But when I was looking for a good research question, everything felt incremental. So I started moving toward computer science. And cryptography was exactly what I was missing, because it deals with real-world problems. Today, cryptography is used everywhere. It is used to ensure that the messages we send are confidential and authentic. When I text with someone, how do I know the message I received is the message that was sent? How do I know that the person who claims to have sent the message is the one who actually sent it? What does it mean to know that? The concepts are very philosophical, and the way we model it mathematically is really beautiful. It hit the spot for me, both the purity of the math and the applicability.

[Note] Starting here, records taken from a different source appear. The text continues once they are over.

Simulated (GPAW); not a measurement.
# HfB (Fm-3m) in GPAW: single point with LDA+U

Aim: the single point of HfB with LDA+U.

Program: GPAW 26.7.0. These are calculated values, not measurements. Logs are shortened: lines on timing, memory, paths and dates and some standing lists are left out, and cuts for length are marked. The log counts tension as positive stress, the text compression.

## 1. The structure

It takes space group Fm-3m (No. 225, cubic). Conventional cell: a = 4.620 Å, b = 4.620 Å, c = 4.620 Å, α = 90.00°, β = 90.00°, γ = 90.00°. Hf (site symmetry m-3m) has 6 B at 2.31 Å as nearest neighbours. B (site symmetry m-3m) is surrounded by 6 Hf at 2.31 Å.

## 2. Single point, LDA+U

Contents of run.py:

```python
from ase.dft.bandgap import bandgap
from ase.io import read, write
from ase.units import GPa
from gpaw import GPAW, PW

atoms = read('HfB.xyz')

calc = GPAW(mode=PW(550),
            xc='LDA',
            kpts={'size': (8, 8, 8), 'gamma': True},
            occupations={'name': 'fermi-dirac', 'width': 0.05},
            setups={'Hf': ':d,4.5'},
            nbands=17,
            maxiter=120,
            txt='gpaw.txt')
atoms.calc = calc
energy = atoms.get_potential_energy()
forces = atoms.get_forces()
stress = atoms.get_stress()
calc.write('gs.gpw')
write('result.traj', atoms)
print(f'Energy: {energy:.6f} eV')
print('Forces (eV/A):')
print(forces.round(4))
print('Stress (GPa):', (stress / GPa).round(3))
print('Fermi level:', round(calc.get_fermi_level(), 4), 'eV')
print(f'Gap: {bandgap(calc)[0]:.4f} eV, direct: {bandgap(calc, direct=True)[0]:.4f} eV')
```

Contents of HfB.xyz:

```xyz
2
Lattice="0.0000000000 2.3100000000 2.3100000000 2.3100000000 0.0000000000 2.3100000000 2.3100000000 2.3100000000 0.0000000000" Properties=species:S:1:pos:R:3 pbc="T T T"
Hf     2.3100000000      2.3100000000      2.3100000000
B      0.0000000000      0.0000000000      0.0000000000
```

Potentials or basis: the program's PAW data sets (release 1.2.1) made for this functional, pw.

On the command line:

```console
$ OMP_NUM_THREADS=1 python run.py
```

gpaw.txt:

**What kind of cryptographic problems did you work on? **

My master’s thesis was titled “How to Leak a Secret.” Here’s the problem: We know how to digitally sign — to say, “This is me that wrote this message.” But say I want to sign something as an MIT professor, but I don’t want people to know it’s me? That way the secret does hold some water because you know an MIT professor signed it, but you don’t know who.

We solved this with something we called ring signatures, which were inspired by a notion in computer science called witness-indistinguishable proofs. Let’s say there’s a statement and two different ways to prove it. We say there’s two “witnesses” to the statement being correct — each of the proofs. A witness-indistinguishable proof looks the same no matter which you use: It hides which witness you started with.

Ring signatures are similar. In the group of potential secret-leakers, you can think of each person as having a secret key. And the ring signature is essentially proving that this message was signed by someone with one of the secret keys, but it doesn’t reveal which secret key they know. It hides whose secret key was used.

**Would an institution ever actually use this system?**

That’s the beautiful and scary thing about it — I can do it with nobody else being involved. I can sign as a member of the group without the group’s permission. It’s not clear if this is a feature or a bug, but it’s clear it is a scientific discovery. Ring signatures have been used — there’s a cryptocurrency called monero that says they use it for the privacy of transactions. But frankly, I don’t really know who’s using our work. The truth is, I’m too busy to follow it.

**How did your work evolve into analyzing the security of our devices?**

In the early 2000s I was at the end of my Ph.D., working with Shafi Goldwasser at MIT. People had just started talking about cloud computing, which now we use every day. Before, you had a huge desktop where everything was done. With the increase in large data collection, computations became more costly, and they started to be done remotely. The idea is there’s a powerful cloud that does computations for you. But you may not trust the cloud platform, so how do you know that they’re doing the computation correctly? Sometimes there may be an incentive to cheat because the computation can be very costly. And then in some settings you may be worried about random error. So you really want a proof that this computation is correct.

But typically proofs are very long, and weak devices can’t verify long proofs. Even for devices that can, it’s very costly. So is there a way we can shrink the proofs? Information-theoretically, no. But it turns out that by using cryptographic tools, we can instead generate succinct certificates that are very, very hard to fake. These are called succinct non-interactive arguments, or SNARGs. It’s not a proof, really. But as long as you cannot solve some problem that we cryptographers believe to be very hard, like factoring large numbers, then you cannot fake the succinct proofs.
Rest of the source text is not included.